[time-nuts] NTP to discipline Raspberry Pi

Hal Murray hmurray at megapathdsl.net
Fri Jul 26 13:13:57 EDT 2013


mc235960 at gmail.com said:
>   Most interesting.  I do however have an issue with your wording.
> "Already, this tells us that the smallest meaningful timestamp resolution on
> the Pi is 1 microsecond."

>   Timer resolution may be limited ( I haven't trawled the code), but
> timestamps are supported to nanosecond resolution as timespec{} is 64 bits.
> and clock_gettime() returns that.

Right.  But if you read the clock many times in a row, you will get several 
copies of the same value followed by several copies of the next value...

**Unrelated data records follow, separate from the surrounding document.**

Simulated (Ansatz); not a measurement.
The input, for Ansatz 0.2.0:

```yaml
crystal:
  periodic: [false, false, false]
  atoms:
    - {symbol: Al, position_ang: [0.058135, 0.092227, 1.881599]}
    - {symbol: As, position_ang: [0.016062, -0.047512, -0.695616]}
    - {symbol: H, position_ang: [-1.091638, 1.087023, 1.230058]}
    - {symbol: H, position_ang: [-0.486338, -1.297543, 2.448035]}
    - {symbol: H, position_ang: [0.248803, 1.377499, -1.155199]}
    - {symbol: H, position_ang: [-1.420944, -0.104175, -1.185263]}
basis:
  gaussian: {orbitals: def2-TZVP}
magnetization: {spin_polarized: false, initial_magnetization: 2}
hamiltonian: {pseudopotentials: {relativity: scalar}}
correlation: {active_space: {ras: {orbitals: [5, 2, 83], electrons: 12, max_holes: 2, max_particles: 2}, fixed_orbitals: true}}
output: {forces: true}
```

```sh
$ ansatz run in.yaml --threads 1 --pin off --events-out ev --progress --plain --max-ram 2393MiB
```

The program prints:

There are two different ideas here.  One is do you see low bits (below 
microsecond) when you read the clock.  The other is what size are the steps 
between values that you see.

Suppose the clock on your system is nominally 1 microsecond.  In reality, it 
will be slightly off.  If you are running ntpd, it will tell the kernel how 
far off.  The kernel will then adjust the clock by 1.000037492 microseconds 
per tick rather than 1.0, so you will see low bits.


>   That said NTP limits itself to timeval{} stamps, ie usecs.

Huh?  NTP has been doing sub-microsecond for years.

There is another quirk with NTP.  It measures the tick rate and fills in the 
bottom bits with random.  (I can't explain why.  If you are unlucky, you can 
see time going backwards.)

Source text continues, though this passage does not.